I recently finished reading a book by Shawn Achor called The Happiness Advantage, essentially a “greatest hits” of positive psychology. It’s filled with great tips to help generate a positive mindset. Here’s the consistent message of the book: our formula for happiness is backwards. Success doesn’t precede happiness, it follows it. In other words, if you’re able to create and maintain a good frame of mind you’re more likely to produce successful outcomes.
Now this isn’t a self-help/the world is yours/the power of intention kind of thing. It’s a maxim that’s based on clear data rather than wishful thinking. Several studies have utilized priming (an effort to get people to think about certain topics such as happiness) to examine the consequences of good mood on performance tasks. Here’s a selection from the book to get you thinking:
Studies have found that, across the board, in both academic and business settings, these same benefits [of priming positive thoughts] persist throughout our adult lives. For instance, students who were told to think about the happiest day of their lives right before taking a standardized math test outperformed their peers. And people who expressed more positive emotions while negotiating business deals did so more efficiently and successfully than those who were more neutral or negative. The implications of these studies are undeniable: People who put their heads down and wait for work to bring eventual happiness put themselves at a huge disadvantage, while those who capitalize on positivity every chance they get come out ahead.

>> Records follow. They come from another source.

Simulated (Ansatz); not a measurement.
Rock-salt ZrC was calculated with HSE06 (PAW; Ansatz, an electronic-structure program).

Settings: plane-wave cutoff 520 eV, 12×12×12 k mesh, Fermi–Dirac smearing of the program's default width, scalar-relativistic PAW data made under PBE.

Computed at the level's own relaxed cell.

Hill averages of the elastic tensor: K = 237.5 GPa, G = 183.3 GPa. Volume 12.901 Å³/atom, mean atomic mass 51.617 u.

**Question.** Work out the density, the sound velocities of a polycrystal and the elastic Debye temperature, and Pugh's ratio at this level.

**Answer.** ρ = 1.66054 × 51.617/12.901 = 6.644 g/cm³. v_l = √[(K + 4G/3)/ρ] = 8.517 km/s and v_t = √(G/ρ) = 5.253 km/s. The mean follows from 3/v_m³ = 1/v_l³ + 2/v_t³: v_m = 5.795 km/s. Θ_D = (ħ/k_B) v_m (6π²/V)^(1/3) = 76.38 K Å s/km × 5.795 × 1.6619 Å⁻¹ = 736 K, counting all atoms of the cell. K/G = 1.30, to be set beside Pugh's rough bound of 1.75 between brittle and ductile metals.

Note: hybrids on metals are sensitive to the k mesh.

Is it really possible? Can happiness be a choice? Can it lead to more positive outcomes? Yes. There’s much we can do to help ourselves. Achor discussed “Conscious Acts of Kindness” rather than random acts of kindness. Intentionality matters – we can actually plan to implement strategies such as helping one person a day, offering one compliment per day to a co-worker, or ensuring that we start dinner conversation with our loved ones with a recounting of the day’s successes before discussing anything else.
The payoff is obvious. We get to be in a better mood and combat stress, anxiety, and depression. Others in our lives get to enjoy our ‘better selves.’ Moods are contagious. Would you rather project a positive, happy mood or a negative, dour mood? You can choose and you can take action to share the happiness advantage.